No reader who has ever derived pleasure from a book has much confidence in these cataloguing methods. Subject indexes, literary genres, schools of thought and style, literatures classified by nationality or race, chronological compendiums, and thematic anthologies suggest to the reader merely one of a multitude of points of view, none comprehensive, none even grazing the breadth and depth of a mysterious piece of writing. Books refuse to sit quietly on shelves: Gulliver’s Travels jumps from “Chronicles” to “Social Satire” to “Children’s Literature” and will not be faithful to any of these labels. Our reading, much like our sexuality, is multifaceted and fluid. “I am large,” wrote Walt Whitman, “I contain multitudes.”

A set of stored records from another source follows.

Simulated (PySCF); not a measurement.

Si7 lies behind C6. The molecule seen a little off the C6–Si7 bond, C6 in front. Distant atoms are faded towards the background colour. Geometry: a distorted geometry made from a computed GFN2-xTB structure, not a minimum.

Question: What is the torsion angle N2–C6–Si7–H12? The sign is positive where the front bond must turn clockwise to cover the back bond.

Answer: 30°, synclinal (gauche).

The notion of “gay literature” is guilty on three counts: first, because it implies a narrow literary category based on the sexuality of either its authors or its characters; second, because it implies a narrow sexual category that has somehow found its definition in a literary form; third, because it implies a narrow political category that defends a restricted set of human rights for a specific sexual group. And yet the notion of “gay literature,” albeit recent, doubtless exists in the public mind. Certain bookstores have “gay literature” shelves, certain publishers publish “gay literature” series, and there are magazines and papers that regularly bring out stories and poems under the rubric of “gay literature.”

What then is this “gay literature”?

At the risk of committing a tautology, what is in general understood by “gay literature” is literature concerned with gay subjects. This can swing from obscure hints about “the love that dare not speak its name,” in Lord Alfred Douglas’s self-silencing phrase, apparent in some nineteenth-century writing, to explicit chronicles of gay life in our time by authors who may or may not be gay. Sometimes books dealing with nongay subjects by gay writers (E. M. Forster’s A Passage to India, Edward Albee’s Who’s Afraid of Virginia Woolf? for instance) are put on the same “gay literature” shelf as books with an explicitly gay content — Marguerite Yourcenar’s Alexis or Manuel Puig’s Kiss of the Spider Woman—as if the critic, editor, or bookseller were deliberately attempting to catalogue the person, not the person’s work. Certain writers refuse to have their work labeled “gay” (Patrick Gale, Timothy Findley) and refer to it as “books by a writer who happens to be gay.” As usual with this kind of labeling, the exceptions to any proposed definition make the process finally useless, so that every time the label is applied it must be redefined.